Address given at St Mary's, Nenagh on Sunday 30th August 2020, the 12th after Trinity.
‘Get behind me,
Satan! You are a stumbling-block for me!’
What a shock it must have been for Peter to hear Jesus address him in these cutting words, as recorded by Matthew (16:21-28) in the reading we have just heard.
Peter had been the first to say, ‘You are the Messiah’, when Jesus had asked ‘Who do you say that I am?’ But now, ‘Jesus began to show his disciples that he must go to Jerusalem … and be killed’. Peter is shocked by Jesus’s words. Like most Jews of his day, he expected the promised Messiah to come as a great conqueror to destroy the gentiles – including the hated Romans - and to rule over a revived Kingdom of Israel. The Messiah would vanquish his foes, not be killed by them! So Peter remonstrates with Jesus: ‘Look here, Jesus, that can’t be right!’ he says - or words to that effect. Then Jesus turns on Peter and calls him Satan.

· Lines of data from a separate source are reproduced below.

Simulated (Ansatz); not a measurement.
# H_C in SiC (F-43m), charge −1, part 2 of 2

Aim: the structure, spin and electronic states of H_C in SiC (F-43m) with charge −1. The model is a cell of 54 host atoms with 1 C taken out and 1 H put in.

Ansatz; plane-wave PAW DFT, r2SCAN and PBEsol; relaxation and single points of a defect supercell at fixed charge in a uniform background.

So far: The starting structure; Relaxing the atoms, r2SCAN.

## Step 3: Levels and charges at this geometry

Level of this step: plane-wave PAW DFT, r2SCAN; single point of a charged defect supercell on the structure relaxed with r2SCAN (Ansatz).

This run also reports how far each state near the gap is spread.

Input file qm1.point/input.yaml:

Why was Jesus so hard on Peter, his great friend and disciple? Jesus knew that God’s way was not the way of violent earthly conquest, but the way of self-sacrificing love. He needed to teach Peter and the other disciples to change their thinking. I feel sure Jesus didn’t want to die a painful death, but he must have realised this was the inevitable outcome of what God called him to do. He was determined to face it bravely. But Peter tries to argue him out of it, in an echo of Satan tempting him in the wilderness.
Isn’t this often the way it is? When we’ve made up our minds what is the right thing to do, even at a cost to ourselves, our friends and loved ones may try to talk us out of it. The tempter can be the very person dearest to us! Yet we must not allow even the pleading voice of love to stop us from doing God’s will. This surely is what Jesus felt that day – no wonder he responded as he did.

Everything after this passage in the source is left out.